Mel watched a lot of the opening ceremonies, I did not. Oh the TV was on and playing, behind me as I worked at the computer, but I rarely turned around to actually watch the thing. I did hear Bob Costas and Matt Lauer babbling on and on about what a wonderful show China was putting on for the world.
Well hell, you give me 300 million dollars, lend me 11,000 out of work performers and I can throw a pretty good shindig myself. What I am wondering is whether or not China will introduce some new games to the Olympics this year, like Tank Blocking....where they invite students to stand in front of the giant machines again and see how many can successfully stop them from advancing. How about Olympic crowd control...they could have their military take a large portion of the Olympic village and see how long it will take them to clear it of all humans...breathing that is.
Yes, I am joking, but the bottom line is a leopard can not change his spots. I would suggest that before you get to feeling all warm and fuzzy toward the 1.8 BILLION Chinese over there, maybe you should remember the old fable about the scorpion and the crocodile.
One day, long ago, a scorpion approached a crocodile who was laying on the banks of the Nile river. The river was wide and deep and the scorpion asked the croc if he would give him a ride across the river on his back.
“I am no fool,” the crocodile said. “You will sting me and I will die.”
“Oh no,” the scorpion replied, “if I did that, then I would drown too.”
The crocodile thought about it for a moment, then he agreed. The scorpion jumped onto the back of the crocodile and the beast waded into the swift, deep, water. About half way across the river, sure enough, the scorpion stung the crocodile.
As the large beast sank below the water, mortally wounded, he cried out, “WHY,” he said. “Why did you do it, now we will both die.”
The scorpion gave a shrug of his shoulders and said, even as he too began to sink. “I am a scorpion, after all, it is what I do.”

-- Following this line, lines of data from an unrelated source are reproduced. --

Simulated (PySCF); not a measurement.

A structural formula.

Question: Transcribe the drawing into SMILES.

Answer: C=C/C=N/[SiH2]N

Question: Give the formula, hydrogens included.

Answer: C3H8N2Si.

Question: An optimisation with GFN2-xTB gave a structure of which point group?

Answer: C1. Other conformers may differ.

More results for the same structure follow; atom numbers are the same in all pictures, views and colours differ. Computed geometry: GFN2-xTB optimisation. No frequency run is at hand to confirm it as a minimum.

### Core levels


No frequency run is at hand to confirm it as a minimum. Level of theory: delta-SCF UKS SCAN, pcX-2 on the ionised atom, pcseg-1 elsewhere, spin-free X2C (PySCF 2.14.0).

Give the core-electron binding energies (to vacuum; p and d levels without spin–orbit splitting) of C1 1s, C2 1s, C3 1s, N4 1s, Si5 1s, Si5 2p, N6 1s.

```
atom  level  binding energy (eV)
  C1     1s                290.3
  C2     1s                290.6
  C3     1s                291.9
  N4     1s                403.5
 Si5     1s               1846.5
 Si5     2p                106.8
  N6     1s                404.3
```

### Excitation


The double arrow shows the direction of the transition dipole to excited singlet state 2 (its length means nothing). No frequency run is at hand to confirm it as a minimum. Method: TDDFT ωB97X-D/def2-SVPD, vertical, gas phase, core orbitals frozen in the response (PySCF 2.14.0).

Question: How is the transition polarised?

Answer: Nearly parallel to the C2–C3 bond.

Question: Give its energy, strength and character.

Over the past few months, I have noticed a trend in the media to paint only a good picture of China. Hell, now we even have some scientist arguing that it was the Chinese who actually discovered America. It seems that, on the coast of Oregon, they have discovered an ancient site that dates back a thousand years. They believe it to be one of the first Chinese laundries in the new world. Now as the local indigenous tribes in America did not have a written language, there are no surviving laundry receipts that would prove, beyond a shadow of a doubt, that it was a Chinese laundry. Did the Vikings do laundry?